The FOX executive team took questions from reporters on a conference call this morning ahead of this afternoon’s upfront presentation in New York City. MANY of the questions focused on the big announcement that American Idol would return next January for a 15th and FINAL season. FOX’s breakout hit, Empire, which is set to return in the Fall, for an 18 episode run, was also a big topic of conversation.
American Idol will return in 2016 in its usual timeslot with the same judges–Keith Urban, Jennifer Lopez and Harry Connick Jr.–and the same format as the current season. It will air twice a week, Wednesday and Thursday. When the live shows begin, the combination performance results will air on THURSDAYS (rather than Wednesday as it is currently). To end the series in a celebratory and nostalgic manner, production will be inviting former judges and alumni to return for one last goodbye.
Special guest stars for Empire weren’t name checked, but promise to be “amazing.” Many stars have “lined up to be on this show.” It was confirmed that singer/producer/songwriter Ne-Yo is set to compose music for the series, along with Timbaland. FOX decided not to change the series’ air date or time period–Wednesdays at 9/8c pm. “We want to reward our fans. We’d be crazy to move it.” There isn’t an issue with content as far as the time slot. FOX realizes that appointment television is so rare these days, they didn’t want to disturb a formula that has worked spectacularly so far.
Empire, as well as other scrpted fare, will air in two uninterrupted installments. Part one in the fall will lead up to a “big cliffhanger.” Part 2 will come in the spring. “This will give more consistency for our viewers and create built in events for our series twice a year.”
The following are complete questions and answers from the Q & A regarding Idol. uI wonder how thrilled the team was to have 2/3 of the conference taken up with Idol questions!
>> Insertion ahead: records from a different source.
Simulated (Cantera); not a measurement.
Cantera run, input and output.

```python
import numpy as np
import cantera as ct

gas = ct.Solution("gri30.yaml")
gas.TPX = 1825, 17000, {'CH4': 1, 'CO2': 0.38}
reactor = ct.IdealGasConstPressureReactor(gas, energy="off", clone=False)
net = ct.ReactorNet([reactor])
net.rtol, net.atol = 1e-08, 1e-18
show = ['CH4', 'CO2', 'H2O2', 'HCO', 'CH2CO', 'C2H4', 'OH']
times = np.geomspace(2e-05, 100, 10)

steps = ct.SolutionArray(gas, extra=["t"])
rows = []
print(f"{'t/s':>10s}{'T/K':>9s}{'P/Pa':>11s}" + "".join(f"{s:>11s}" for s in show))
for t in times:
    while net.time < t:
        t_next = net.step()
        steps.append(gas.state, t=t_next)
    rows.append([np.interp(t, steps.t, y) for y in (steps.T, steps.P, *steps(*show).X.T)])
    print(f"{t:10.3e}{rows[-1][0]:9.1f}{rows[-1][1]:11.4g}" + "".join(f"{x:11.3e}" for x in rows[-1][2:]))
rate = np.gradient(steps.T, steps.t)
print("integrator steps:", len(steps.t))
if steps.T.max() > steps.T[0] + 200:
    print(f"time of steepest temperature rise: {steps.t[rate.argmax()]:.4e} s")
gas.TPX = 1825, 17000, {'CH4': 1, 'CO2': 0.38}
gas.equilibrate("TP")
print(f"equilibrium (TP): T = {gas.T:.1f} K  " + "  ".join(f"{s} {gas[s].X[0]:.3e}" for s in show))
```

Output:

On making the decision to bring American Idol to an end: “It was not an easy decision. American Idol has been such a vital part of FOX for its run. We spent a lot of time talking with the producers about the future of American Idol and collectively we all arrived at the conclusion that it was time to bring the show to an end. We really wanted to do it in a way that felt special and celebratory and treated the show the way that it deserved to be treated. [The final season is] going to be a true season long celebration. We’re already talking about surprises we can have for the fans to make it feel special, and to send it off in a way that is as significant as its run it’s had on our network.”
Will judges like Simon Cowell, Randy Jackson and Paula Abdul have some role in the final season? “We would welcome any of them back. Obviously, the executive producers are focused right now on ending this season in a big way. We’re having conversations with them about anything that you can imagine in terms of what would be celebratory, what would feel nostalgic, and all of the things that you might do to send the show off in a way that feels memorable.”
What happens to the franchise now that the original run of Idol is over? “We haven’t had any kind of detailed conversations with them about life post next season. We have a very collaborative relationship with [Idol production company] Freemantle, Core is part of the greater 21st century FOX family. I think the future for the franchise–the story remains to be written. Idol still is a popular franchise in other parts of the world. It just felt collectively with them, it was the right time to bring this run to a close. I think the future–there is endless possibilities.”
Are there any surprises ahead for the finale and beyond? “We don’t really have anything to share today about what’s going to happen next season. We’re just staying focused on ending this season. If you can imagine the conversations that we’ve been having with them about what next season will look like, and finally making a pretty emotional decision to bring the show to an end. It really consumed the conversations that we’ve had thus far. I’m sure next week after the show has wrapped we’ll start having more concrete conversations about exactly what next season will look like. I will tell you, having spent time very recently with former Idol judges, there’s a lot of enthusiasm about coming back and paying tribute to a show that launched many many successful careers. I think there’s going to be a lot of enthusiasm around former contestants and judges being a part of the show.”
Is FOX out of the singing competition business? “I don’t think we’d ever make that kind of proclamation. Obviously Idol has been such a strong performer for us and continues to be a strong performer. We have a new head of unscripted programming…she and her team are developing all sorts of unscripted programs including performance shows. We’ll see what comes in that feels most creatively vibrant and we certainly could end up in that space. It feels that space–you need to re-invent performance shows somewhat. That certainly would be a challenge we would welcome.”
How seriously did the network consider bringing Idol back in the summer, or blowing up the format completely, before deciding to end it altogether? “We really didn’t give a lot of thought to that. Idol is a #1 show on broadcast, I believe for eight seasons. It was a collective decision that we made with the producers that the right way to send this show out is right in the time period that it’s had for these last years and to make it a celebratory event. It still has a great deal of popularity in viewing and we’re going to deliver a really special season next year.”
There was a question about bringing back Brian Dunkleman. The room erupted in laughter. “Where is Brian Dunkleman? If you get me his number I will call and invite him.”